When I read John’s encounter with the Lord in Revelation, it reminds me of Isaiah’s vision of God in the temple in Isaiah chapter 6. There are parallels but there are significant differences as well, and those differences are important for us as believers.
And when I saw him, I fell at his feet as dead. And he laid his right hand upon me, saying unto me, Fear not; I am the first and the last: (Revelation 1:17)
First, there are the reactions. Both men were overwhelmed by what they saw. When you read their accounts, they are practically running out of words to describe the scene. Both men are also overwhelmed by their unworthiness. Isaiah cries out:
“…Woe is me! for I am undone; because I am a man of unclean lips, and I dwell in the midst of a people of unclean lips: for mine eyes have seen the King, the LORD of hosts” (Isaiah 6:5).
John is just as overcome by the Lord’s presence and tells us he “fell…as dead,” but an acknowledgement of sin is conspicuously absent from his account. Is it because John was sinless? No. It is because John’s account is after the cross and Isaiah’s is before the cross. John has no need to bemoan his uncleanness because he is clean through the finished work of Christ.
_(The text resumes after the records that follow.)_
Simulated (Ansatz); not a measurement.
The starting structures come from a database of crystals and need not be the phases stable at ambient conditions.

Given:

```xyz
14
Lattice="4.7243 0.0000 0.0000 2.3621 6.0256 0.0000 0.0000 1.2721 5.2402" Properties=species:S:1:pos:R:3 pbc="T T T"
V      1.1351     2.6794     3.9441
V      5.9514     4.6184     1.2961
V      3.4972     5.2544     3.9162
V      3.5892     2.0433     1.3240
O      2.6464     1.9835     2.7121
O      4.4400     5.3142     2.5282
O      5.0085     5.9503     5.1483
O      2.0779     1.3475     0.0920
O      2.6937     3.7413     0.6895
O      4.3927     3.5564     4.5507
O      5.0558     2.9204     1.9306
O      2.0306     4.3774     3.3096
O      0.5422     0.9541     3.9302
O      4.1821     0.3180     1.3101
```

There is another significant difference in these two accounts. Both men had very real and personal encounters with the Lord, but when you read Isaiah’s account of God in the temple, there is a definite feeling of distance between the prophet and God. Isaiah sees the Lord “upon a throne, high and lifted up” (Isaiah 6:1). He saw angelic beings busily ministering and praising God. As they flew, they “cried unto one another and said, Holy, holy, holy is the LORD of hosts” (v. 3). When Isaiah declared his uncleanness, it was not God who approached him. The prophet says:
(6) Then flew one of the seraphims [a kind of angel] unto me, having a live coal in his hand, which he had taken with the tongs from off the altar:
(7) And he laid it upon my mouth, and said, Lo, this hath touched thy lips; and thine iniquity is taken away, and thy sin purged.
Remember, this is a vision. So physical actions often represent spiritual realities. Isaiah was not literally touched with a burning coal, but the spiritual reality is that he was cleansed in order to serve.
John says he heard the Lord’s voice behind him (Revelation 1:10) and when he finally turned to see Who was speaking, he “fell at His feet as dead.” That there was no distance between John and the Lord is made even more clear because the Lord “laid his right hand upon” John (v. 17). In Scripture, the right hand is the hand of blessing and fellowship. Why was the Lord so close to John and with Isaiah so distant? For the same reason that John felt no need to declare his uncleanness. Because John is after the cross, what has separated man and God is no more. Those who know Christ as Savior have immediate fellowship with Him.
Because of Christ, I am clean before my heavenly Father and I have close fellowship with Him as my Father. What a difference Christ makes!